NEW YORK (The Deal) -- Engineering firm Aecom Technology (ACM - Get Report) on Sunday announced plans to acquire rival URS (URS) in a cash, stock and assumed debt deal valued at $6 billion.

Terms of the deal call for Los Angeles-based Aecom to pay $56.31 in cash and stock for URS, a premium of 8% over the target's Friday close and 19% above its trailing 30-day average close. URS holders will receive $33 in cash and 0.734 shares of Aecom, and have the option to elect either all cash or all stock subject to conditions.

The deal values URS' equity at $4 billion, with Aecom also set to assume URS' debt. Post-deal URS holders will own about 35% of the combined company.

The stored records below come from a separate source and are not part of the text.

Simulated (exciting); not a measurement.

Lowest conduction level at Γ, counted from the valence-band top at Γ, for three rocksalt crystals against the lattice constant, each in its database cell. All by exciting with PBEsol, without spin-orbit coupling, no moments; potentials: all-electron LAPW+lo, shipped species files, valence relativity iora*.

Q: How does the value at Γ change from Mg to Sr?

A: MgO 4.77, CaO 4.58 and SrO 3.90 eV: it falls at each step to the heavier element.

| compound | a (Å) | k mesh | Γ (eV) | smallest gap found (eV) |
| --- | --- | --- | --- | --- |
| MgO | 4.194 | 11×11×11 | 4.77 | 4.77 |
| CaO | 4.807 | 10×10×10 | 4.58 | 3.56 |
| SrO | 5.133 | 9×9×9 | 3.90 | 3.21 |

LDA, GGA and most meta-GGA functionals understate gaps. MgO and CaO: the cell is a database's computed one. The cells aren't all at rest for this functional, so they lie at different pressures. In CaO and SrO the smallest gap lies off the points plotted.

San Francisco-based URS is a provider of engineering and construction services for public agencies and the private sector, boasting more than 50,000 workers in 50 countries. Aecom said that the combination would create an engineering and construction giant with more than 95,000 workers in 150 countries, with pro forma Ebitda of $1.3 billion on more than $19 billion in sales, nearly twice that of industry rival WorleyParsons Ltd.

"This combination creates an industry leader with the ability to deliver more capabilities from a broad global platform to reach more clients in more industry end markets," Aecom CEO Michael S. Burke said in a statement.

The deal would make Aecom one of the largest companies in terms of revenue in the engineering and construction industry, and make it the largest publicly traded firm headquartered in Los Angeles. Post-deal Burke will remain as CEO, with Aecom executive chairman John Dionisio serving as board chair. Aecom said at closing it expects to elect two URS board members as new directors.

Aecom said it has received a financing commitment from Bank of America Corp. to provide debt financing in connection with the purchase that will be used to refinance a portion of existing Aecom and URS debt as well as to fund the cash consideration to be paid. At close Aecom said it expects to have about $5.2 billion in total debt outstanding.

URS had been under pressure from activist hedge fund Jana Partners LLC, owner of a 9.7% stake in the firm. The two sides in March announced a deal that put four of the dissident fund's directors on the company's board and which prompted URS to form a board committee to explore ways to create value.

Martin M. Koffel, chairman and CEO of URS, in a statement called the deal "a compelling strategic combination that we believe will benefit our clients, stockholders and employees."

Aecom was advised by Chris Mead and Steve Baronoff of Bank of America Merrill Lynch along with Moelis & Co. LLC's Jeff Raich, John Joliet and Stuart Goldstein, with Gibson, Dunn & Crutcher LLP partners Jonathan Layne, Peter Wardle, Hatef Behnia, Sean Feller, Linda Curtis, Joshua Soven and Adam Di Vincenzo providing legal counsel.

URS received financial advice from Gordon Dean and Nick Osborne of Dean Bradley Osborne and Wesley Walraven and Cary Cochman of Citigroup Inc. and took legal counsel from a Wachtell, Lipton, Rosen & Katz team including Edward Herlihy and David Shapiro and Cooley LLP's Sam Livermore and Howard Morse.